The most important authentication mechanism for mails is DMARC, “Domain-based Message Authentication, Reporting & Conformance”. It’s a mechanism by which you can verify that a mail, for example from paypal.com, is really coming from Paypal. It prevents spoofing of the From: header by third parties.
When AOL went live with a DMARC policy for their domains in April 2014, it marked the start of a very wide deployment, and is now used for mail domains such as citibank.com or facebook.com.
Another trend in mail security is the focus on reputation. Instead of treating all mails the same, independently of where they are sent from, mails are more and more being analyzed for where they come from, instead of only what they contain. If, for example, my mail server uses an IP address that was previously used to send spam mails, its reputation is going to be bad, and further mails from the same IP will be also categorized as spam.
With DMARC, not only the reputation of the sending IP addresses can be used, but that of the authenticated mail domains as well. So Google is for example likely to trust mails coming from paypal.com, if it is DMARC-authenticated. DMARC ARC even makes it possible to evaluate the reputation of servers that only relay mails (for mailing-lists for example).
So this is the trend: evaluate the reputation of mail servers and mail domains, possibly also based on user feedback, and categorize the mails accordingly. It makes a lot of sense, and it really improves mail security for all of us. But there is one downside: small mail domains can’t build their reputation enough “up” to be able to reliably send emails. Even if their reputation is neutral, it just takes a single bad report, and deliverability is impacted.

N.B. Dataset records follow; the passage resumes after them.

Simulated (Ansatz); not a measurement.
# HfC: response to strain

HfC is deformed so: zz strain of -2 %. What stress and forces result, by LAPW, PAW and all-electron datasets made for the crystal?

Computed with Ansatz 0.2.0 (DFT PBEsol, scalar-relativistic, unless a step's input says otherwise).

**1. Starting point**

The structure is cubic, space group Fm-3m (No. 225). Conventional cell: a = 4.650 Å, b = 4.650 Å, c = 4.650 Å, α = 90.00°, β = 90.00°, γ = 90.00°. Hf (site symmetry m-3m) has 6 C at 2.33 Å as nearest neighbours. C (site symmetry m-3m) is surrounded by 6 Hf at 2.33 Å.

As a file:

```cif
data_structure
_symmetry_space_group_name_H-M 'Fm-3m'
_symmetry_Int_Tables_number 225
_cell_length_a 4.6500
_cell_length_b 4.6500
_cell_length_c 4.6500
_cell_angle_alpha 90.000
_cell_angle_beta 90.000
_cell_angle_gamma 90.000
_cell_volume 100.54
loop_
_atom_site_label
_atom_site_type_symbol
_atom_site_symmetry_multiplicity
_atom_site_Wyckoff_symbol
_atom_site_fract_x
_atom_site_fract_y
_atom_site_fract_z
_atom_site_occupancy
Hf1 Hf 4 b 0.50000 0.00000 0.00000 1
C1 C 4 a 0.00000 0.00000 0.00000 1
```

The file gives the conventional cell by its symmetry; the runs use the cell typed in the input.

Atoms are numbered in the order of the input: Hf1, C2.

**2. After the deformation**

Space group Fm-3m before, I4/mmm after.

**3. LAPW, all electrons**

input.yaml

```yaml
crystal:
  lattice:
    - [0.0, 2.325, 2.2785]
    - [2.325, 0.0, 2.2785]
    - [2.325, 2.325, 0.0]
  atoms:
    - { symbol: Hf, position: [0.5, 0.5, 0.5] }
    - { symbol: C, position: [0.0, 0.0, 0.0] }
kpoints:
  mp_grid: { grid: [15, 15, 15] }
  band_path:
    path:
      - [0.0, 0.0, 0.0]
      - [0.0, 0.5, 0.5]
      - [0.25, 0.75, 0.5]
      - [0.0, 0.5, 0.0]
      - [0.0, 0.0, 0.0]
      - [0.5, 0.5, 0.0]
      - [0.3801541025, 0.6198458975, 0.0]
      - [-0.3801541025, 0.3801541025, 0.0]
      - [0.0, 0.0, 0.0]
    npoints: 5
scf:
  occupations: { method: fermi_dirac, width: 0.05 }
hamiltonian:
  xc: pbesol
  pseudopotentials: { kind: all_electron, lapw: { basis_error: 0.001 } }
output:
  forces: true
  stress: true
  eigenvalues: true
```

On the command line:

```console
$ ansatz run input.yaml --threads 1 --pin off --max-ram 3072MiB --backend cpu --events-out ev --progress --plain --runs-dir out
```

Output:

My sister told me a few days ago that she couldn’t send mails to hotmail.com anymore. I checked, and indeed hotmail.com was reporting that my IP address had a bad reputation and therefore mails were rejected. The bad reputation was coming from the fact that somebody else in the same netblock sent spam mails. I had to route the mails for hotmail.com to another server, so that it appears as coming from a different IP. It showed me that big mail hosters are becoming more and more aggressive in using reputation-based systems, and it was becoming increasingly difficult for me to pass these tests.
If you think that filtering spam mails is difficult, think again. Today, the hardest job of a mail administrator is ensuring mail deliverability. If you operate a small mail domain on your own server, good luck. I am moving to the cloud.